Bruno Haible writes:
> Hashtables are certainly good for big lists. However, small lists (of size
> < 10) are the most frequent ones. Are you sure that your change didn't slow
> down the frequent case?
>
> I would recommend to find out the threshold from which the hash table solution
> is more efficient, and continue to use the old listbased (and nonconsing!)
> approach for the "small lists" case.
Even for the simple cases (eq/eql) there are interesting issues.
One is how to measure, another is when/where to measure.

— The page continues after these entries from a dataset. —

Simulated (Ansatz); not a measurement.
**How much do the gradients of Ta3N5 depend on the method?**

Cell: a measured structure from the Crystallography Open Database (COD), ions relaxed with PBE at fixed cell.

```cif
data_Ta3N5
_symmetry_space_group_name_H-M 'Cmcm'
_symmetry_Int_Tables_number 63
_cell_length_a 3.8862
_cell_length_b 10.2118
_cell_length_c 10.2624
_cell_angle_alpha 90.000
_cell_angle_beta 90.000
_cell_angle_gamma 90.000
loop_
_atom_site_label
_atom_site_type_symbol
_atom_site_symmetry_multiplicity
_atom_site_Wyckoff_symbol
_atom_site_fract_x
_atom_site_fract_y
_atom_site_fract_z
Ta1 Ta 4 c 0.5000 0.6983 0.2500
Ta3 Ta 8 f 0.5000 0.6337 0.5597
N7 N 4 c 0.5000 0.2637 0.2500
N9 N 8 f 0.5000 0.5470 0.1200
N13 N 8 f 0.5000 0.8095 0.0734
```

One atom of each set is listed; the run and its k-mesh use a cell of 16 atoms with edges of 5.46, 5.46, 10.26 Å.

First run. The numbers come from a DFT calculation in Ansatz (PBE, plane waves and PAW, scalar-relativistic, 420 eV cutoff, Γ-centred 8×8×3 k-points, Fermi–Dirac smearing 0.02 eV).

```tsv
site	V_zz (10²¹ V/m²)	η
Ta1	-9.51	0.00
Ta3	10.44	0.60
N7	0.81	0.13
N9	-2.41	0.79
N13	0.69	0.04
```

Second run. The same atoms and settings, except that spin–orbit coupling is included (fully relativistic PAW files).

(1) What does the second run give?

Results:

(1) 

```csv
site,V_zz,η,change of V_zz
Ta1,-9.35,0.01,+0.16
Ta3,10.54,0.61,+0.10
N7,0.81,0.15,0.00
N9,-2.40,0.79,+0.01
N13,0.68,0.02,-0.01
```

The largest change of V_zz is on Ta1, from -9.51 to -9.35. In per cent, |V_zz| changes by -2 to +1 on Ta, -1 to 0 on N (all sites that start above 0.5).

I suggest not measuring at compile time, since this would
give different algorithms for different builds, and that's
a problem for such things as debugging. I'm not even sure
I'd want different algorithms on different architectures
unless they're radically different from any I know.
I suggest a simple model like this:
time to create hash table = m1 + m2 x size
time to add to hash table = m3
time to test membership in table = m4
time to test membership in list = m5 x size
where all of the m's are to me measured relatively
infrequently (less than once per clisp version), stored
in source files and treated as constants.
The list version cost of setdifference is then estimated
as (* (length x) (* m5 (length y)))
while the table version cost is estimated as
(+ m1 (* (+ m2 m3) (length y)) (* (length x) m4))
You might want to compute a few more constants that allow
you to avoid the computation of expected costs in at least
the smallest cases:
First, of course, if x or y is actually empty then you
know the answer.
Next
if m4 > (* m5 (length y)) ;; list vs last term of table
then clearly list is better. That can be tested by
(< (length y) #.(floor m4 m5)) ;; floor so as to compare ints
Similarly,
if (+ m2 m3) > (* m5 (length x)) ;; list vs 2nd term of table
which can be tested by
(< (length x) #.(floor (+ m2 m3) m5))
I figure in the cases where both x and y are nonempty the cost
is already at least (length x) + (length y) so you haven't lost
much by testing those two things.
In the case where neither is true I think it's worth your time
to evaluate the estimated cost formulae.
====
Things are much more complicated for equal and other more complex
tests, since the costs of the test and hash depend on the arguments
and the two algorithms do different numbers of those operations!
I can imagine all sorts of approaches, such as
 assume the cost of test and hash (m3, m4, m5) are very high
 assume the cost of test and hash are very low
 examine the data at run time to decide
 execute both in parallel
(so you're at least within a factor of 2 of the better one)
Note that it's even possible for the cost of hashing
to be very high while the cost of testing is very low
(if all of the objects to be compared are large but differ
in the first place you look).
I suggest in any case that you implement the two algorithms
as separate functions and make them both available in the
ext package so the user who knows which one he wants can
just call it by name.
Off hand I think I'd prefer the approach of assuming test and hash
are both expensive but I expect there are lots of arguments that
I've not yet considered.
I hadn't actually intended for this to turn into a research project
but I'm afraid it's already too late.